Thursday, December 31

Rantings

There was a time in my life when all I thought about was myself. Not that I knew it then. I'm not even sure I fully understand it now. I wasn't consciously self absorbed, but it was there. In the plain old fashion of speaking, I was thinking about someone else. Someone that didn't even exist. But I wanted it to exist so badly because I wanted it to be mine. We have these feelings as children, not quite in the full sense. When I was little, I wanted to be a mermaid. I knew it couldn't happen, but I wanted it to be true. I would go to the public pool with my best friend and swim with my feet stuck together just to see what it would feel like. Then, this imaginary character was implanted in my mind and I felt like the little girl at the pool all over again, taping my ankles together so I would have a tail.
There is some minute level of Godliness in all of this want. I once read that the reason we wanted imaginary things to be true is because in our minds, they are close in likeness to heaven. In our minds, heaven is a place like Narnia without Jadis, or Oz with out the Wicked Witch of the West. Heaven is a place where all our dreams come true. It is earth without poverty and ignorance and corruption. It is our shallow fantasy of a perfect place.
Charles Dickens said it best when he described ignorance. He described it as a scrawny little boy, with Want as a sister. He said to beware them both, but mostly the boy. Ignorance is part of the problem of humanity. We see things like poverty and hunger and AIDs, but turn the TV off because we dont want to think of it. We say it's because it is so horrible, that it makes us sad, but in truth, it is because we are scared little girls and boys hiding under our beds when our parents fight.
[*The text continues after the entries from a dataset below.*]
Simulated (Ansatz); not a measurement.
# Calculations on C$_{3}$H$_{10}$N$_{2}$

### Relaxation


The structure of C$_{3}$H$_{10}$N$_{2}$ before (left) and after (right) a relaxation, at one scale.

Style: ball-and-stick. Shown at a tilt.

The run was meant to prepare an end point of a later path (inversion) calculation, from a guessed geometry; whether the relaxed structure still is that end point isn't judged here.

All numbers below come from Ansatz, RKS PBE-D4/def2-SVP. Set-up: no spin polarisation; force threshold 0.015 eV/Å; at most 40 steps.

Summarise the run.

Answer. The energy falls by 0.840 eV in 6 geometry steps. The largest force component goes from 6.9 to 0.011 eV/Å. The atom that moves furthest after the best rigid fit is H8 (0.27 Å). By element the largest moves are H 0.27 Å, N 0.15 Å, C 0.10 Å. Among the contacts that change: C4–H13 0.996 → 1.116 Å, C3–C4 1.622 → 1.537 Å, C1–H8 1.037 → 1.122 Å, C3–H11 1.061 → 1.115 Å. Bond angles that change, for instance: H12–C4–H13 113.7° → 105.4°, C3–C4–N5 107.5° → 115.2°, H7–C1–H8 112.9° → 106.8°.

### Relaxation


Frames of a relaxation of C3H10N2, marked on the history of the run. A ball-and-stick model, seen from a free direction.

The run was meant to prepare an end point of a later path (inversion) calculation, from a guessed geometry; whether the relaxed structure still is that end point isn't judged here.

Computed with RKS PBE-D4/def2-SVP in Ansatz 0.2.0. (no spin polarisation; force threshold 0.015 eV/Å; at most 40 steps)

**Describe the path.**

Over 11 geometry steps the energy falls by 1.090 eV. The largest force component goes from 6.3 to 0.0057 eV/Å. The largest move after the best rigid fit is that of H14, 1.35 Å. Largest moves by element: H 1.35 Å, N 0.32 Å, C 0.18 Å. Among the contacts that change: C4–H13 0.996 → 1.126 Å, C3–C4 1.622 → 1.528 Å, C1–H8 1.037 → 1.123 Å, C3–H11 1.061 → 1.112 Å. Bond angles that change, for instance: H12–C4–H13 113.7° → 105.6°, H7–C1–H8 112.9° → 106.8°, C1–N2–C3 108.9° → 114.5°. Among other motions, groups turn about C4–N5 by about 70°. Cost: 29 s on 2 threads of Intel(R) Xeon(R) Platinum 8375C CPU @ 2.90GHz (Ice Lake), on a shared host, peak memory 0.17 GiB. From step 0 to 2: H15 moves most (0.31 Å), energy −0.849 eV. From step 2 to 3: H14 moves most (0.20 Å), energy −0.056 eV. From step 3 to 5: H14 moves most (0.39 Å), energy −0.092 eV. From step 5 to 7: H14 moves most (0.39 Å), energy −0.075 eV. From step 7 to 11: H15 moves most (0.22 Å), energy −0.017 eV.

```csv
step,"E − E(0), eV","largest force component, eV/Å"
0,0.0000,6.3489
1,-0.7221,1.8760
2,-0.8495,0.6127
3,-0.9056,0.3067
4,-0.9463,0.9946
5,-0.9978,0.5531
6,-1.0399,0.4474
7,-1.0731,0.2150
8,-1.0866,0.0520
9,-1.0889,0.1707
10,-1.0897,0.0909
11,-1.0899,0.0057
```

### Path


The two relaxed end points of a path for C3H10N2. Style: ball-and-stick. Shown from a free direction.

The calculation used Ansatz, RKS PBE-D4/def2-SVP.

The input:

I'm not sure what made me think about all this. Maybe it's because i'm feeling philosophical. More likely because i'm reading Blue Like Jazz, and it's making me think about this sort of thing, which is something I don't normally like to do. Some of it scares me, some makes me angry, and some I just plain don't understand. I don't like not understanding. If I were a demigod, it would be my fatal flaw. Anyway, hope you don't mind my rantings. And maybe I got you thinking. That wouldn't necessarily be a bad thing.